The latest guest on Joe Rogan's popular podcast, The Joe Rogan Experience, is Charlie Walker, a British explorer, writer, and public speaker. Walker specializes in long-distance human-powered expeditions.
During his 12-year career as an explorer, Charlie Walker has traveled to some of the most remote places on the globe. His expeditions have taken him to Arctic tundras, Congolese jungles, various deserts, the highlands, the Tibetan plateaus, and many more places.
Walker is also notorious for having traveled over 50,000 miles on bicycles, foot, horses, rafts, and dugout canoes. In 2010, Charlie Walker embarked on the longest expedition of his career. On the journey, he covered 60 countries on his bicycle.
By the end of the expedition, Walker had transversed through the furthest capes in Europe, Africa, and Asia. The entire endeavor took four-and-a-half years to complete.
The Brit is a member of the prestigious Royal Geographical society. He is also a three-time recipient of the 'Mad but Marvelous' Grant. Walker has authored two books based on his travels, 'On Roads That Echo' and 'Through Sand and Snow'.
Walker's exploits have been featured in many leading media organizations like the BBC, Sunday Times, and Radio 4.
Catch the JRE episode below:
Joe Rogan asks Charlie Walker why he became an explorer
Joe Rogan kicked off episode No.1832 of his podcast by asking his guest Charlie Walker why he decided to become an explorer. The British native answered by saying that he is just a very curious person:
"I suppose it comes down to, I'm just really curious. I want to get to these places, see, you know, people living lives differently to mine. I grew up in a tiny little village where, you know, it's nice, but nothing really happened. And I suppose I started travelling when I was eighteen... and just got more and more curious and slowly realized that I enjoy travelling more if I was getting to places by I suppose by physically difficult means"
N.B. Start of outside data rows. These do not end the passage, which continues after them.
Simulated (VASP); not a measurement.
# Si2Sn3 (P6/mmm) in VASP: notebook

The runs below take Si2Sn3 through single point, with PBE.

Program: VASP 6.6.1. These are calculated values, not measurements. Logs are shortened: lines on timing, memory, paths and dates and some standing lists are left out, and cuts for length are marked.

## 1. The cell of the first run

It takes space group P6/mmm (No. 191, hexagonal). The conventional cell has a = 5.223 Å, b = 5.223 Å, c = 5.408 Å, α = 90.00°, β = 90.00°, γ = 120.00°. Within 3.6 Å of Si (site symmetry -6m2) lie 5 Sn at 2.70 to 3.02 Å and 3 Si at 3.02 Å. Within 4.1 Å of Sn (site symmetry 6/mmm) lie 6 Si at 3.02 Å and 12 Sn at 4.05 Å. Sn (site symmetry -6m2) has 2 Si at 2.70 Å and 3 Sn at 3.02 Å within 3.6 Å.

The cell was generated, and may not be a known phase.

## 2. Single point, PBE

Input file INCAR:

A curious Joe Rogan then quizzed Walker on what his first physically challenging trip was. The wanderlust explained that his first grueling trip was when he biked a distance of one thousand miles from Beijing to Mongolia.:
"The first time I did anything sort of particularily physically challenging was I flew to Beijing and I had a flight out of Mongolia and kind of quiet last minute I thought oh! well you know its a thousand between the two, I'll take a bike, a bicycle. It took two weeks to cross up to the Ulaanbaatar, the capital of Mangolia... and frankly those two weeks were particularily sh***y "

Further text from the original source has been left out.